With great pleasure, I would like to turn the call over to Mark Kalvoda, our Chief Financial Officer, to review our financials in greater detail.
Mark Kalvoda - CFO
Turning to Slide 6, our total revenue for fiscal 2011 fourth quarter grew 45.9% to $368.1 million, compared to the same period last year, primarily reflecting our strong equipment sales. We achieved parts revenue growth during the fourth quarter of fiscal 2011 over strong comps from the fourth quarter of fiscal 2010. Organic and acquired growth continues to drive all three of our revenue streams.
Turning to Slide 7, our gross profit for the quarter was $56.1 million. Our gross profit margin improved to 15.2% from 14.7% last year. The improvement in gross margins was driven by higher equipment margins due to increased market demand and the timing and increased amount earned under manufacturer incentive programs compared to the same period last year.
We improved our operating expenses as a percentage of net sales in the fourth quarter of fiscal 2011. Expenses decreased to 10.5% of sales, a 130 basis point improvement, which reflects our ability to leverage fixed operating costs across higher revenues.
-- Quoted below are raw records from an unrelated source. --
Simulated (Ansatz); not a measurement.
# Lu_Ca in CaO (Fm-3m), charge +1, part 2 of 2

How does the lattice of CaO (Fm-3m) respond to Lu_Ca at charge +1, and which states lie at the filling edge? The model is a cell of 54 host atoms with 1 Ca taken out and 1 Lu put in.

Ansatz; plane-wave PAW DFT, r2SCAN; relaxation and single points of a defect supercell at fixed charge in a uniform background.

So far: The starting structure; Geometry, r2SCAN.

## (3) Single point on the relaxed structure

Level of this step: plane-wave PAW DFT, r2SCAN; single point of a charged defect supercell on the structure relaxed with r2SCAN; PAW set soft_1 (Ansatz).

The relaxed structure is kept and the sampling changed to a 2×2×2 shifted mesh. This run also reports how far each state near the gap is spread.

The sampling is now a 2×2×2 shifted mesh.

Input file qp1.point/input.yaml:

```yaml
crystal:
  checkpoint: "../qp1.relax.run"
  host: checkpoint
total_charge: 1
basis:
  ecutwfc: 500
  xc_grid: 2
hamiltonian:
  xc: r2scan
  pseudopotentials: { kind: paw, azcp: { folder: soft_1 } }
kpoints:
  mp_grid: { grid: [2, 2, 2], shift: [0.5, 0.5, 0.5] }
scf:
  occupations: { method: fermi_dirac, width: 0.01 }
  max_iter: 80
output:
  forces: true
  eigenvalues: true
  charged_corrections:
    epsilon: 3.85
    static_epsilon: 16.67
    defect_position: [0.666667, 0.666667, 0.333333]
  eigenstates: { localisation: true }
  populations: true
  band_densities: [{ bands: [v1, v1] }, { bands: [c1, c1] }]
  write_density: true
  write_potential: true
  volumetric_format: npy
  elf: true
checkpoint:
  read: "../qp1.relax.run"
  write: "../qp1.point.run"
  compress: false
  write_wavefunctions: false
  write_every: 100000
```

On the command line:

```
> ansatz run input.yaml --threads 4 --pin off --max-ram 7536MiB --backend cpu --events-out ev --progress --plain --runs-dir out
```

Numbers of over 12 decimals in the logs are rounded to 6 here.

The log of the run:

Our pretax margins improved to 4.7%, which represents a 230 basis point improvement over the fourth quarter of last year. The improvement reflects operating leverage, improved gross margins, and the positive impact of lower floor-plan interest expense from our new credit agreement which began in the fourth quarter. Earnings per diluted share for the fiscal fourth quarter 2011 increased to $0.57 compared to $0.19 in the fourth quarter last year.
Turning to Slide 8, you'll see our revenue for the full year. We generated $1.09 billion in sales in fiscal 2011, which represents a 30.5% increase compared to last year. The increase was driven by both organic and acquisition growth. All three of our revenue streams contributed to this growth.
On Slide 9, we have an overview of our full-year financials. Our gross profit for fiscal 2011 increased to $174.6 million. Our gross profit margin declined 90 basis points to 15.9%. Gross margins were impacted primarily by lower equipment margins in the earlier quarters of fiscal 2011 due to the market pricing pressures.
Operating expenses improved 110 basis points to 11.9% sales, which again reflects our ability to achieve operating leverage with higher revenues.
Our pretax margins improved 20 basis points to 3.4%. Keep in mind that full-year pretax margins only included the benefit of lower floor-plan interest expense for the fourth quarter when we entered into the new senior credit facility.
Turning Slide 10, we provide an overview of our balance sheet highlights at the end of fiscal 2011. We have cash and cash equivalents of $76 million. Our inventory is $432 million, which we believe is an appropriate level to support our annual sales plan.
I would like to provide more color on our inventory. At the end of our third quarter fiscal 2011, our total inventory was $431 million. It's important to recognize that the inventory balance at the end of the year includes $36 million of additional inventory from our fourth-quarter acquisition. Taking this additional inventory into consideration, our same-store inventory declined from the end of the third quarter to the end of the fourth quarter.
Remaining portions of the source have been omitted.